Glacier-Fjord-Ocean Complex

NYUAD Postdoctoral Associate and Visiting Assistant Professor Carl Gladish works to understand the dynamics of glacier calving, with the Center for Global Sea-level Change.

Over the past two decades, ice loss from Greenland's shrinking ice sheet has contributed one quarter of the global rise in sea level. Retreating outlet glaciers were responsible for about half the ice lost. But understanding the dynamics of the calving front — a glacier's terminus, where icebergs split off — remains limited and "poorly understood for several reasons," said NYU Abu Dhabi Postdoctoral Associate and Visiting Assistant Professor Carl Gladish.

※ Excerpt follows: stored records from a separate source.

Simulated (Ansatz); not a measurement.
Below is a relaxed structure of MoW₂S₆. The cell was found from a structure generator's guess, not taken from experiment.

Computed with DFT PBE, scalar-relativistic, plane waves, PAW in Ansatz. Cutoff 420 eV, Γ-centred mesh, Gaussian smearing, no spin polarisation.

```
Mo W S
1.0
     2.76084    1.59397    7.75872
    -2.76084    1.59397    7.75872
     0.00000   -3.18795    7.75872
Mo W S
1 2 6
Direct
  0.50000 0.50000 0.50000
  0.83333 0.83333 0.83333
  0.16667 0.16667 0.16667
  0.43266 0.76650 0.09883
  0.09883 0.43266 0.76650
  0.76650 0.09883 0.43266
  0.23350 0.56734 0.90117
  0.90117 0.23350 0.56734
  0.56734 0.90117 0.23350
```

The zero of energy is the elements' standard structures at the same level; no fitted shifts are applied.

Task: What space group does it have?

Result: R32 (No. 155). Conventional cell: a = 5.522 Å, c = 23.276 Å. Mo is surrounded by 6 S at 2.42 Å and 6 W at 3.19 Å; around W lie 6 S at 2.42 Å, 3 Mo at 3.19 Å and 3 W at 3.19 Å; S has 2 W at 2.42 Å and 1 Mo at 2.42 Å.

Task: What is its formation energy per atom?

For one, access to the environment poses a challenge. For the past five summers, Gladish, who works with the Center for Global Sea-level Change, led by Professor of Mathematics David Holland, has collected observations at Jakobshavn Glacier, through which 8 percent of the Greenland Ice Sheet ultimately flows into the ocean. Jakobshavn terminates at the head of the long, narrow Ilulissat Icefjord. Icebergs as big as skyscrapers, unable to pass the shallow sill where fjord meets ocean, clutter the way. "But, more intrinsically," Gladish continued, "the glacier-ocean interface is simply very complex," involving different systems operating on disparate timescales by little-understood rules.

With temperature and salinity measurements from Ilulissat, Gladish, who received his Ph.D. in atmospheric and ocean science and mathematics, runs numerical models to better understand the interactions between glacier, fjord, and ocean. "It's a hypothetical world," he explained. By varying conditions at the fjord boundaries, he can test different "what-if scenarios." "Modeling cannot substitute for observations," he said. "However, a numerical model allows us to work out the consequences of our hypotheses about what governs the physical behavior" of the environment.

The team is trying to discover how the retreat of a glacier is being driven by melting at the interface of glacier and ocean, an interaction that should have a relatively small impact on a glacier as a whole. "It is kind of like trying to explain why a person can become ill after eating something small that upsets their system," he said. "But there is strong evidence that temperature changes of one or two degrees Celsius are indeed responsible for quite large changes at major glaciers around Greenland."